Volvo’s latest sales figures reveal a company at a crossroads. While overall vehicle sales dropped 10% in early 2026-dragged down largely by tariffs and regulatory hurdles in the US-the Swedish automaker is doubling down on electric vehicles, with its new EX60 electric SUV generating demand that outpaces projections across Europe. This striking contrast highlights the tension between global trade headwinds and the surging appetite for EVs that Volvo is banking on to fuel its future growth.

Challenging US environment weighs on Volvo

Volvo sold 156,965 vehicles worldwide in the quarter ending February 2026, down 10% from the previous year. The biggest drain came from the US, where fluctuating tariffs-from 27.5% last year down to 15%, then back up again amid legal twists-have sown uncertainty. Former President Trump’s recent moves to reimpose and raise tariffs reflect ongoing trade tensions that complicate matters for automakers reliant on cross-border supply chains and markets.

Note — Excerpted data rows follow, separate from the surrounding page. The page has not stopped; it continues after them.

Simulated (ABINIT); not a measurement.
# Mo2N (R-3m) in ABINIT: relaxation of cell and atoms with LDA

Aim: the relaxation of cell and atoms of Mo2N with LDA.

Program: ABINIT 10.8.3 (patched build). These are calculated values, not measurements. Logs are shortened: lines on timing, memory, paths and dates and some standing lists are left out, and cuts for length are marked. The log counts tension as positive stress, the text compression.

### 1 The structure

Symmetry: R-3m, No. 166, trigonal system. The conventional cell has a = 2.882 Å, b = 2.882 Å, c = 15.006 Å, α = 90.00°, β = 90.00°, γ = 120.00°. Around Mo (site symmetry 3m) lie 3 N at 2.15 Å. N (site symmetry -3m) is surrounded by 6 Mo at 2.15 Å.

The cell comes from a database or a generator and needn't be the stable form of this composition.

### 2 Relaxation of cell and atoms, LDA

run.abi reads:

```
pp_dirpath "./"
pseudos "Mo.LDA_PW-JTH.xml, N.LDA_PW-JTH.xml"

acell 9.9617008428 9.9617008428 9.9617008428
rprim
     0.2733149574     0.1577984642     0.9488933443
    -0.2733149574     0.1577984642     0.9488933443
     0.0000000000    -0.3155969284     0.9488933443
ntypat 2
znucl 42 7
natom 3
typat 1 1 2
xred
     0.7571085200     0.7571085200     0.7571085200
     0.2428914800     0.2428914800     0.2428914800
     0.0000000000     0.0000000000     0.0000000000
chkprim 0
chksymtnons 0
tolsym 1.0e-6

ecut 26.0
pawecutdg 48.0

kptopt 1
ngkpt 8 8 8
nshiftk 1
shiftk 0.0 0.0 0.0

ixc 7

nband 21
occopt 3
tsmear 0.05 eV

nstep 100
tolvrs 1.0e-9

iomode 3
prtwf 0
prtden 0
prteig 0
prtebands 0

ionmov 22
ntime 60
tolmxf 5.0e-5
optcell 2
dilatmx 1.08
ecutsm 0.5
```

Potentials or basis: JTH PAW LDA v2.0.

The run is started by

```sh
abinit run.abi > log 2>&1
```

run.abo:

These issues have hit Volvo’s profitability hard, with a 68% plunge in Q4 earnings following price cuts aimed at propping up sagging demand. The company’s shares have tumbled 25% year-to-date, signaling investor anxiety. Even so, it looks toward volume growth in 2026, though it cautions the outlook remains ”persistently tough.”

Electric vehicles as Volvo’s growth anchor

Where Volvo sees clear opportunity is in electrification. Battery-electric vehicles (BEVs) grew 18% during the quarter and now represent 25% of total sales. When combined with plug-in hybrids, nearly half of all cars Volvo sells are electrified. This momentum is underscored by the EX60, a mid-sized electric SUV launched just last month and already exceeding order forecasts across key European markets, including over 3,000 deposits from Sweden alone.

Erik Severinson, Volvo’s Chief Commercial Officer, described the unexpected surge in demand for the EX60 as a ”good problem.” The company is considering extending operations at its Torslanda plant-the first time ever it might add a summer workweek-to meet these orders, though it stresses a cautious ramp-up to maintain quality.

The EX60’s specs bolster its appeal: it offers up to 810 km of WLTP range, ultra-fast 370 kW charging supporting an 18-minute top-up, and a starting price near €63,000. Built on Volvo’s new SPA3 platform, it complements its siblings like the EX30, EX40, and larger EX90 in forming a competitive EV lineup.

High hopes meet US uncertainties

Despite impressive European performance, Volvo’s US market remains a critical question mark. The EX60’s order books in the US haven’t opened yet, scheduled for later in spring, while overall US sales are stagnating under tariff pressure and a general EV market slowdown. Volvo’s ability to replicate its European success stateside will be key to offsetting losses and recovering confidence among investors and customers alike.

This scenario reflects a broader pattern in the automotive industry: supply chain fragility and geopolitical tensions complicate growth strategies, even as electrification trends gather unstoppable momentum. Volvo’s calculated risk on the EX60 and its increased EV production may prove prudent, but it’s navigating a narrower path than many competitors in more tariff-friendly environments.

As the US market wrestles with tariffs and shifting consumer preferences, how well Volvo can translate European EV enthusiasm into meaningful American sales will likely shape its trajectory in the coming years. The EX60 might just be the make-or-break model for a company caught between a fractured trade landscape and an accelerating electric future.